It is used in the manufacturing of electronics and semiconductors, and is also used as a cooling agent for magnetic resonance imaging machines.
“It is a serious problem,” Roman Dembinski, an organic chemistry professor at Oakland University, told USA Today. “A shortage and disruption would quench our magnets, so we would be without instruments.”
Experts noted that demand from countries such as China was increasing and the growing development of high-tech manufacturers had also put producers under pressure.
With resources shrinking and demand increasing, prices have sky-rocketed. In September, a government auction carried out by the Bureau of Land Management saw crude helium prices for delivery in 2019 jump 135 percent year on year.
The global shortage has hit a number of companies. Chief among those is Party City, which announced on Thursday that it would close 45 stores, accounting for 5 percent of its locations
The New Jersey-based party supplier said it normally shuts between 10 to 15 stores each year, and the latest round of closures came as it aimed to improve its market performance.

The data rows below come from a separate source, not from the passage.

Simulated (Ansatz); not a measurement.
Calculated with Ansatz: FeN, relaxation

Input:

“We’ve made the decision to close more stores than usual in order to help optimize our market-level performance, focus on the most profitable locations and improve the overall health of our store portfolio,” the company’s chief executive James Harrison said in a news release
Harrison, however, also indicated Party City had secured a new helium supplier, which should minimize the fallout from the current shortage.”We believe this new source should substantially eliminate the shortfall we are experiencing at current allocation rates and improve our ability to return to a normal level of latex and metallic balloon sales,” he said.